Generative adversarial networks clearly learn to extract meaningful information about images. After all, they dream up pictures that, to human eyes, can be indistinguishable from photos. Researchers at DeepMind tapped that power, building a GAN that generates feature vectors from images.
What’s new: Jeff Donahue and Karen Simonyan adapted the state-of-the-art BigGAN image synthesizer for representation learning. They modified its discriminator, which learns to differentiate between artificially generated images and training images, and added an encoder network from the unrelated model BiGAN. The new network, dubbed BigBiGAN, not only generates superb images but also learns feature vectors that help existing image recognition networks do a better job.

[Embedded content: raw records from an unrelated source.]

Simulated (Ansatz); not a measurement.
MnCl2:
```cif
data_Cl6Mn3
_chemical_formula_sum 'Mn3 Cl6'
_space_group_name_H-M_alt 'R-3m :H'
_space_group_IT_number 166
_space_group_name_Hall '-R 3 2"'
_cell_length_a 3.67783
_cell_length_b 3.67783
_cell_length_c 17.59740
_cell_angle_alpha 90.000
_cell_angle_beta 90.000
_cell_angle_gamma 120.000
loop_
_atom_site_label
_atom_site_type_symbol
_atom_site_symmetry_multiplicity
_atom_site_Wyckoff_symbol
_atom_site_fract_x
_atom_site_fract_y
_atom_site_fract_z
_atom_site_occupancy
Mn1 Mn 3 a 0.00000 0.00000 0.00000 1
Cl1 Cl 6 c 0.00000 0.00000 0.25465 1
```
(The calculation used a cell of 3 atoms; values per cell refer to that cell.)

Key insight: An encoder coupled with a powerful generator makes an effective representation learner.
How it works: BigBiGAN consists of three main components: generator, encoder, and discriminator.
- The generator learns to create an image from noise sampled from a learned distribution. Its goal is to generate an image realistic enough to fool the discriminator.
- Working in parallel with the generator, the encoder learns a mapping from an input image to its feature vector through a neural network such as ResNet-50.
- The discriminator takes in an image and a feature vector from both the generator and encoder. It outputs a single probability score indicating whether or not the discriminator reckons the image is real.
- The discriminator provides other outputs as well: a score dependent on the images and another dependent on their feature vectors. This helps ensure that the network learns the distributions of the images and feature vectors individually, in addition to their joint distribution.
Results: Used by an image classifier via transfer learning, features from BigBiGAN match the best unsupervised representation learning approach in ImageNet classification. Used as an image generator, it sets a new state of the art for inception score (similarity between original images and their generated counterparts) and Fréchet inception distance (difference between the feature maps of original and generated images).
Why it matters: Representation learning with GANs can take advantage of the world’s massive amounts of unlabeled data. BigBiGAN demonstrates that representations learned by GANs are transferable to tasks beyond image generation.
Takeaway: BigBiGAN takes us one step closer to bridging the gap between what models understand and how they can express that understanding to us.